Adhering to the risqué advertising domain-name website GoDaddy.com is known for, the site will be airing a commercial during Sunday's Super Bowl that features a make-out session between supermodel Bar Refaeli and a nerd.
The nerd, Jesse Heiman, is a 34-year-old Texan known as Hollywood's most famous background extra. He has appeared – briefly – in more than 100 popular movies and TV shows including "Parks and Recreation," "The Mindy Project," "The Social Network," "Old School," "Austin Powers: Goldmember," "Spider-Man," "Catch Me If You Can," and "Bones," to name a few. He has played a water fountain drinker, a chemistry class student, and a winking comic book nerd, among others.
After graduating from Texas State University of San Marcos in 2000, Heiman moved to Los Angeles to pursue an acting career. He sees himself as a John Candy type, according to the Atlantic Wire.
Now, Heiman will star opposite Refaeli, who was voted number one on Maxim magazine's Hot 100 list of 2012, in GoDaddy's newest Super Bowl ad, "Perfect Match."
In the commercial, Heiman plays "Walter," who represents the geeky "smart side" of GoDaddy that "creates a killer website for your small business." "Walter" passionately kisses the "sexy side" of GoDaddy, which Refaeli represents, for roughly 12 seconds. He then pulls back with a sheepish smile on his face.
Race car driver Danica Patrick, who is no stranger to GoDaddy commercials, makes an appearance, too. The tagline is, "When sexy meets smart, your small business scores." The 30-second commercial was released online Friday.
"He had never kissed a supermodel before," Barb Rechterman, chief marketing officer for GoDaddy, told ABC News
of Heiman. "It was really funny. The makeup would come over and work on Danica or Bar and Jesse would be next to them saying, 'Hey, I need some lip balm here.'"
CBS, the network airing Sunday's game, rejected the first version of the ad because it was too provocative, Rechterman said, adding that they had to scale down the kissing a bit.

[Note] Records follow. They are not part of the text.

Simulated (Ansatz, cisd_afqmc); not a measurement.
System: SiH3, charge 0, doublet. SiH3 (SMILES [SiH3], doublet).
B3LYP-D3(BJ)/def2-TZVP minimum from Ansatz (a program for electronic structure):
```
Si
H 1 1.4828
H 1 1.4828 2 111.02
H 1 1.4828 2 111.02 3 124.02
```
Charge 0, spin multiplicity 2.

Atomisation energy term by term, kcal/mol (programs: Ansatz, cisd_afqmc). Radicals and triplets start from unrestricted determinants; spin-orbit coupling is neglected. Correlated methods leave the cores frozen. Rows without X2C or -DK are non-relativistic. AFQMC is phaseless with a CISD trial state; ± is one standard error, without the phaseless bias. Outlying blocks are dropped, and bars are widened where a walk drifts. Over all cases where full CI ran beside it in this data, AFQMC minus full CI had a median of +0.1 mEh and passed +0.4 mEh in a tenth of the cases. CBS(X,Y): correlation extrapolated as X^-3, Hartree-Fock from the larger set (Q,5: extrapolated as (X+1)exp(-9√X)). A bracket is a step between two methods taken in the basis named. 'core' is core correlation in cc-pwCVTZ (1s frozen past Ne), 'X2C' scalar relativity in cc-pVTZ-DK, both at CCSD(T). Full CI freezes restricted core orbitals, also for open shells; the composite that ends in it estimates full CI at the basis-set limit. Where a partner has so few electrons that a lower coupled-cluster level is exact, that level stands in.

Risqué ads starring beautiful women have been GoDaddy's trademark since 2005, when model Candice Michelle appeared in the company's first Super Bowl ad. The company reportedly had 16 percent of the website-hosting market before it started using models in their ads. Now they have just more than 50 percent, according to ABC News.
Rechterman said the ads are meant in "good, light-hearted fun," with the purpose of engaging the company's 11 million customers.